Circles in the night

Posted on 9 July 2020

Astral photography is for those rare creatures who come out when the sun goes down and can focus their cameras without the aid of light. One of these is JON KERRIN, who has mastered the art of star trails. ROBYN DALY sheds some light on how it’s done.

Image credit: Jon Kerrin

About the photograph:
Star-trail Reflections
Jon says, ‘I took this image during one of my astral workshops in the Kouebokkeveld in the southern Cederberg. Aside from making a pleasing composition, the water reflects the light of the stars, which helps to increase the dynamic range and add light to the foreground. This is a stacked image of 70 frames.’

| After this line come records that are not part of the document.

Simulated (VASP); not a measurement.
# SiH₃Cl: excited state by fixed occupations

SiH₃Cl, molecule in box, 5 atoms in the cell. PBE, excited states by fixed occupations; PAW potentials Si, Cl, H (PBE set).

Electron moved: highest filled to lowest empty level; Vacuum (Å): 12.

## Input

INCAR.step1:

Equipment: Fuji XT3, 8-16mm f2.8 lens, ISO 2500, f/2.8, 20 sec

Take it yourself

You can photograph star trails using any camera that allows you to shoot on manual mode. Ideally you want a wide-angle lens with an aperture of f/4 or wider to let in as much light as possible, and to capture the enormity of the sky. Don’t use filters. A sturdy tripod is essential. Choose a tall one so that you don’t have to extend the centre column to get up high. Extending the centre-column increases the chance of camera shake. Jon uses a Gitzo Traveller which is fairly light to carry, yet sturdy. Make sure your battery is fully charged.

When To Shoot
For astral photography you want minimal to no cloud cover. Winter nights generally give the best crisp, clear skies (depending on where you are in the country). When it’s cold, watch for condensation on your lens, which usually happens between three and five in the morning. If you’re shooting the Milky Way, you want a totally dark sky, but for star trails, a moon can be a blessing as it adds light. However, don’t point the camera at the moon as it will be a bright white blob in your picture; it’s best if it’s behind you, adding an ethereal light to your scene.

Find The Pole
In order to capture the stars turning in that mesmerising circle, you need to find the South Celestial Pole. This is an imaginary point in the southern sky around which all stars appear to turn. Fortunately, there are apps to help you find it: try either The Photographer’s Ephemeris or PhotoPills (both R149,99). While it’s lovely to have the symmetry of the star trail in the centre of the sky, placing the South Celestial Pole off-centre can also create a captivating image.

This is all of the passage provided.